Supported maximum speeds are the ones of the eMMC standard 4.41 as well
as the speed of SD standard 4.0. Only 3.3 Volt is supported.
Required properties:
- compatible : should be one of:
cavium,octeon-6130-mmc
cavium,octeon-7890-mmc
cavium,thunder-8190-mmc
cavium,thunder-8390-mmc
mmc-slot
- reg : mmc controller base registers
- clocks : phandle
Optional properties:
- for cd, bus-width, vmmc-supply, vqmmc-supply, and additional generic
mmc parameters please refer to mmc.txt within this directory
- cavium,cmd-clk-skew : number of coprocessor clocks before sampling command
- cavium,dat-clk-skew : number of coprocessor clocks before sampling data
Deprecated properties:
- spi-max-frequency : use max-frequency instead
- cavium,bus-max-width : use bus-width instead
- power-gpios : use vmmc-supply instead
- cavium,octeon-6130-mmc-slot : use mmc-slot instead
GPIO control via vmmc-supply & vqmmc-supply:
Two types of regulator object can be specified as mmc properties,
typically regulator-fixed controlled by GPIO pins.
Octeon/OcteonTX chips commonly use GPIO8 as an MMC-reset pin.
In systems which may boot from MMC, it starts as input, and is gently
pulled up/down by board logic to indicate the active sense of the
signal. Chip reset then drives the signal in the opposite direction
to effect a reset of target devices.
Device tree should model this with a vmmc-supply regulator, gated by
GPIO8, so GPIO8 is driven in the non-reset direction when MMC devices
are probed, and held there until rmmod/shutdown/suspend.
This allows a warm reboot to reset the MMC devices.
Octeon/OcteonTX MMC supports up to 3 mmc slots, but any
level-shifting to accommodate different signal voltages is
done by external hardware, under control of an optional
vqmmc regulator object, typically controlled by GPIO.
If any mmc-slots have a vqmmc-supply property, it is taken as a warning
that we must switch carefully between slots (unless they have the same
vqmmc object), tri-stating MMC signals to avoid any transient states
as level-shifters are enabled/disabled.
Even when so-called bi-directional level shifters are used,
this technique should be employed when using different bus-widths
on different slots, disabling level shifters to avoid presenting
non-uniform impedance across DATA0-7 & CMD when non-selected
4-wide slots are left enabled, while accessing 8-wide targets.

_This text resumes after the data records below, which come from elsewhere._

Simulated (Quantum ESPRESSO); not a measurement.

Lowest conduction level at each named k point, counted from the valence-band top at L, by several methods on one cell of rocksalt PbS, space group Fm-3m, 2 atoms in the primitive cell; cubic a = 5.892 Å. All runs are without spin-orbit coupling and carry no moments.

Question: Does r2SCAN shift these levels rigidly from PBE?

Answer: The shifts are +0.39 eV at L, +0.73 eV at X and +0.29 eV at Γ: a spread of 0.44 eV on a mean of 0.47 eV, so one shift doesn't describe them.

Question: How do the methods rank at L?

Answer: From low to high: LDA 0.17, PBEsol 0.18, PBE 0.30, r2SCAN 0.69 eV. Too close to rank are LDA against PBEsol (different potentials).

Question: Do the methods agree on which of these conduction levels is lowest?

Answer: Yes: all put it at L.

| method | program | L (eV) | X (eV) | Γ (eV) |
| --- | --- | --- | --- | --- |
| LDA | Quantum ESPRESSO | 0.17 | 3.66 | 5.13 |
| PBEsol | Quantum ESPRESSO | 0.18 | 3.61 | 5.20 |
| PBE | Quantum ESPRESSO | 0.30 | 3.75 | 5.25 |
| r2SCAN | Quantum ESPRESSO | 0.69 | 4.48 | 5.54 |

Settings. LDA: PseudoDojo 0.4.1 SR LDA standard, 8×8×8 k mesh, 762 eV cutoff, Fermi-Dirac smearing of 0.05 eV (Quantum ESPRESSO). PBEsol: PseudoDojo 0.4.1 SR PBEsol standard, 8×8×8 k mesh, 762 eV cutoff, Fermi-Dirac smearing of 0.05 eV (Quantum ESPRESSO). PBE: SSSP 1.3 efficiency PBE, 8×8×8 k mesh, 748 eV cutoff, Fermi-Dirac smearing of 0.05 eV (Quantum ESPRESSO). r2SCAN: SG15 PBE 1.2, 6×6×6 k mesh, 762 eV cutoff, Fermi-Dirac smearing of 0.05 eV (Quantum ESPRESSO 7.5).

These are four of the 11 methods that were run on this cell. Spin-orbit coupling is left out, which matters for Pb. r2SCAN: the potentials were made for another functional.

Note that it's not possible to specify multiple regulators
controlled by same GPIO pin, but with different active state.
If one GPIO line is require to switch voltage/routing between
different mmc-slots, specify a vqmmc-supply on one slot, but
not the other. The regulator_disable call on leaving that slot
will implicitly switch the state to support the unmarked slot.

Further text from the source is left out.